New research commissioned by the Football Foundation has revealed that the majority of people believe having enough good quality local sports sites would help reduce the sort of social unrest and antisocial activity that hit new heights in recent weeks.
When asked about the effect increasing and improving sports facilities in their region:
• Almost 60% of the 1,100 adults surveyed believe that improving sporting facilities for young people would reduce anti-social behaviour
• Half say it would stop groups and gangs from hanging around street corners
• While 40% say it would increase their sense of pride in the community
• A significant number of respondents believe more/better facilities could prevent children and young people joining gangs (40%), as well as reducing crime (37%).

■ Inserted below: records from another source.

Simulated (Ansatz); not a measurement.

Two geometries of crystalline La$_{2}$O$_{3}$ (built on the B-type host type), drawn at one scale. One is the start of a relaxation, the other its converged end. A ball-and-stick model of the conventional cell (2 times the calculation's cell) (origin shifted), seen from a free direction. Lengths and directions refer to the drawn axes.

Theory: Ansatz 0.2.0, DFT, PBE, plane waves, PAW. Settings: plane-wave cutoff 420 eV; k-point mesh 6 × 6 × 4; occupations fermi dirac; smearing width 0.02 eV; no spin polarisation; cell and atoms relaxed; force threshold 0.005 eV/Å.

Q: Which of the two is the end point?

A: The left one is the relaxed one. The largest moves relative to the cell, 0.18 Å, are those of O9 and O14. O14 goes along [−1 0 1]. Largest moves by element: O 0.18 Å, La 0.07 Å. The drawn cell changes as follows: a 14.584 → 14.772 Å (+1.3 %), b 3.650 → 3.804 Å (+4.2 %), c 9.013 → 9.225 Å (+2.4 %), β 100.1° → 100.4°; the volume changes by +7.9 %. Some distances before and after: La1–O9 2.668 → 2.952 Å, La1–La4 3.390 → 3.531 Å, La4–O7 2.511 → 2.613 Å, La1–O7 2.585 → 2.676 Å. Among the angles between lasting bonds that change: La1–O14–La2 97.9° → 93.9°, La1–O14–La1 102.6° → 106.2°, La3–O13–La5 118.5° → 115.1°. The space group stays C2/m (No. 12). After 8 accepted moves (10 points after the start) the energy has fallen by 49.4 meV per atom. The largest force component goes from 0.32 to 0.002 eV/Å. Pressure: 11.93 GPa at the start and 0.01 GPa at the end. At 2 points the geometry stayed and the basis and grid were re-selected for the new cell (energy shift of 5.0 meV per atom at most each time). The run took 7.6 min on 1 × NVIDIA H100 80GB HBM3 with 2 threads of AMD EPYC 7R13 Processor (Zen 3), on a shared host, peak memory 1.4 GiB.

The Football Foundation believes that the beautiful game can help nurture respect, giving young individuals the opportunity to gain and display respect to team mates and their sporting opposition. Since it was launched in 2000 the Foundation has funded more than 1,500 new or upgraded local sports facilities across the country, with investment provided by the Premier League, The FA and Government (via Sport England). Participation has increased on average by 10.5% at sites that the Foundation has invested in.
The findings were backed by former Premier League and England player, Dion Dublin, who is a supporter of the grassroots game and who recently visited a new Football Foundation site in Leicester, where he played in his youth.
Dion said: “Having enough good quality local sports facilities is incredibly important for sport at all levels. Every player, myself included, started at the grassroots so it is vital that we have the platform to nurture the next generation of talent.
“But it’s also essential for society as a whole: football and other sports are a great way to let off steam and to stay fit and healthy. We are not going to be able to encourage people to get active if they have nowhere to play their sports and we are way behind other countries in that regard.
“That’s why I’m supporting the work of the Football Foundation. I’ve seen at first hand the massive difference the Football Foundation is making by building better facilities for local people, both where I grew up and across the country, with investment from the Premier League, The FA and Government.”
Paul Thorogood, Chief Executive of the Football Foundation, added: “The Football Foundation’s robust evaluation systems have consistently demonstrated how quality facilities provided in the right areas can significantly help to increase participation in sport generally and provide positive alternative activity for young people in particular.
“This latest research demonstrates the importance the general public places on having access to good quality local sports facilities, not just for playing sport, but as a critical component to exploiting the undoubted power of sport to address issues of social cohesion and health, especially among young people. The Foundation has done a great deal, over the past 11 years, to develop local sports facilities where they are most needed; however, it can only do so much with the resources it has. Much more could and needs to be done.
“The Foundation will continue to work hard to improve this country’s local sports infrastructure with our core funders, the Premier League, The FA, the Government and other key partners, such as Barclays and the Greater London Authority.”